Why do I have replication lags and errors in my RDS for PostgreSQL DB instance?
Last updated: 2022-06-22
I am getting replication errors and lags in my Amazon Relational Database Service (Amazon RDS) for PostgreSQL instance.
You can scale reads for your Amazon RDS for PostgreSQL DB instance by adding read replicas to the instance. RDS for PostgreSQL uses PostgreSQL native streaming replication to create a read-only copy of a source DB instance. This read replica DB instance is an asynchronously created physical replica of the source DB instance. This means that sometimes the replica can't keep up with the primary DB instance. As a result, replication lag can occur. The replica DB is created by a special connection that transmits the write ahead log (WAL) data from the source DB instance to the read replica. Therefore, the read replica checks the WAL logs to replicate the changes done on the primary instance. When the read replica can't find the WAL on the primary instance, the read replica is recovered from the archived WAL data in Amazon Simple Storage Service (Amazon S3). For more information, see How streaming replication works for different RDS for PostgreSQL versions.

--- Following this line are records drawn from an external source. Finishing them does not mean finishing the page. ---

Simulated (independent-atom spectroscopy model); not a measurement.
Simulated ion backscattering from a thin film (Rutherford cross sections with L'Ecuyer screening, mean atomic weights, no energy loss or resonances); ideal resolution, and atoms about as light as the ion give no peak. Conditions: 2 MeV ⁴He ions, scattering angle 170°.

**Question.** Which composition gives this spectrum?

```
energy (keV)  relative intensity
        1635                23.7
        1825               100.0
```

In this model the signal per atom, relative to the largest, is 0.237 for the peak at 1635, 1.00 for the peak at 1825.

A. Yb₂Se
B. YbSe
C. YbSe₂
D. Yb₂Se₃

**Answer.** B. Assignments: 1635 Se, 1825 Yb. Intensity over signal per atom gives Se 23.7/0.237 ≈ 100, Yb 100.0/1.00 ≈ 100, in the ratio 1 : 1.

You can monitor replication lag in Amazon CloudWatch by viewing the Amazon RDS ReplicaLag metric. This metric shows how far a read replica has fallen behind its source DB instance. Amazon RDS monitors the replication status of your read replica. Then, it updates the Replication State field in the Amazon RDS console to Error if replication stops for any reason. The ReplicaLag metric indicates how well a read replica is keeping up with the source DB instance and the amount of latency between the source DB instance and a specific read instance.
You might see one of the following errors in the RDS for PostgreSQL error logs when replica lag increases:
- Streaming replication has stopped: You get this error when streaming replication between the primary and replica instances breaks down. In this case, replication starts replaying from archive location in Amazon S3, leading to further increase of replica lag.
- Streaming replication has been terminated: You get this error when replication is stopped for more than 30 consecutive days, either manually or due to a replication error. In this case, Amazon RDS terminates replication between the primary DB instance and all read replicas to prevent increased storage requirements on the primary instance and longer failover times.
The read replica instance is available even after replication is terminated. However, replication can't be resumed because the transaction logs required by the read replica are deleted from the primary instance after replication is terminated.
The most common reasons for increase in the replica lag are the following:
- Configuration differences between the primary and replica instances
- Heavy write workload on the primary instance
- Transactions that are running for a long time
- Exclusive lock on primary instance tables
- Corrupted or missing WAL file
- Network issues
- Incorrect parameter setting
- No transactions
Configuration differences between primary instance and read replica
Incorrect replica instance configurations can affect replication performance. Read replica handles a write workload that's similar to that of the source instance along with additional read queries. Therefore, use replicas of the same or higher instance class and storage type as the source instance. Because the replica must replay the same write activity as the source instance, the use of a lower-instance class replica can cause high latency for the replica and increase replication lag. Mismatched storage configurations increase the replication lag as well.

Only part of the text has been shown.